YouTube has an incentive, therefore, to make it more difficult to download (or "scrape") their content.
I'm not particularly sure of the specific details, but apparently YouTube has added JavaScript (a programming language that executes in the browser) as a hurdle to jump over. A simple python script doesn't have enough brains to execute JavaScript, only enough to realize that it exists. (Clearly, youtube-dl is sophistication enough to have jumped over it.)
These are the conclusions I come to, having written software for about a decade.
1) Once you give information to someone, be it text, pictures, sound, or video -- they will do whatever they want with it, and you have no control. Oh, yes -- it may be illegal. Maybe unethical. But the fact of the matter is you do not have control over information once it leaves your hands.
2) Adding hurdles to make it harder to access the information does little to stop someone who is dedicated to accessing it.
3) Implementing a subset of JavaScript in such an elegant and tiny manner is quite impressive.
How you interpret these facts depends on your worldviews. If you are a media and content creator, you will view these facts differently than a politician, and a teenager.

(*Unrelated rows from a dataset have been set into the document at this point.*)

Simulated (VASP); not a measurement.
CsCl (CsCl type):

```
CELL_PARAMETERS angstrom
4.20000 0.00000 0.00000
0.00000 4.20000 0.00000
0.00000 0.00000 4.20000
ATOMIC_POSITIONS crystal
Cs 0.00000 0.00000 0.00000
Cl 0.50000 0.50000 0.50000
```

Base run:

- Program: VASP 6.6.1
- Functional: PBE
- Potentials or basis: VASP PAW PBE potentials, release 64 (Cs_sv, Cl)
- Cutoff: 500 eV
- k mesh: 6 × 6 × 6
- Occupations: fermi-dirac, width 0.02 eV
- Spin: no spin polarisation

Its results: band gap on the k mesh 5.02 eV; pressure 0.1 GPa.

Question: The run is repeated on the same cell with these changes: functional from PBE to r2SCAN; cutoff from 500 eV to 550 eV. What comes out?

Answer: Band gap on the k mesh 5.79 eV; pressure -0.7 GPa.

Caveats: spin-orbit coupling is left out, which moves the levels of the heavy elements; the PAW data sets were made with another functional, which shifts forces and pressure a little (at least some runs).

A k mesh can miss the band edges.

As an engineer and amateur philosopher, I certainly support the rights of content creators to be paid for their work. And yet, I fear that more and more, content creators want to lease me a right to listen their music, instead of own a copy of it.
I used to own CDs, DVDs, movies, and books. What happens if Amazon or YouTube decides to not serve me anymore? Anything I've "purchased" from them, I lose access to.
Further more, if I create a song, I used to be able to burn copies of CDs and distribute it on the street corners. Now, you have to sign up to stream on Spotify. This is a double edged sword -- I get a wide audience, but Spotify will do whatever they want with me.
This troubles me.
Usually in a virtual machine.
The browser is client-facing and everything there is possible to reverse engineer and figure out. So if you design a web-based application, and are depending on client-side Javascript for any security or distribution enforcement, it can be helpful, but can ultimately be unwound and cracked even if obfuscated, etc.
> Be impressed at what was achieved here?
Yes. Try to download a YouTube video with out it or an online service which is probably using it internally.
This video goes into some of the design and tradeoffs: https://www.youtube.com/watch?v=Jc_L6UffFOs
TL;DW: they optimized for fast creation/destruction of low-footprint VMs with no JIT or garbage collection.
Some of the stuff is kind of questionable to me in the sense that I could believe you could probably make some kind of sufficiently wonky JS that this would do the "wrong" thing.
But it's super cool that they are able to do this as I think it shows that claims of JS complexity based on the size of JS engines is overlooking just how much of that size/complexity comes from the "make it fast" drive vs. what the language requires. Here you have a <1000LoC implementation of the core of the JS language, removed from things like regex engines, GCs, etc.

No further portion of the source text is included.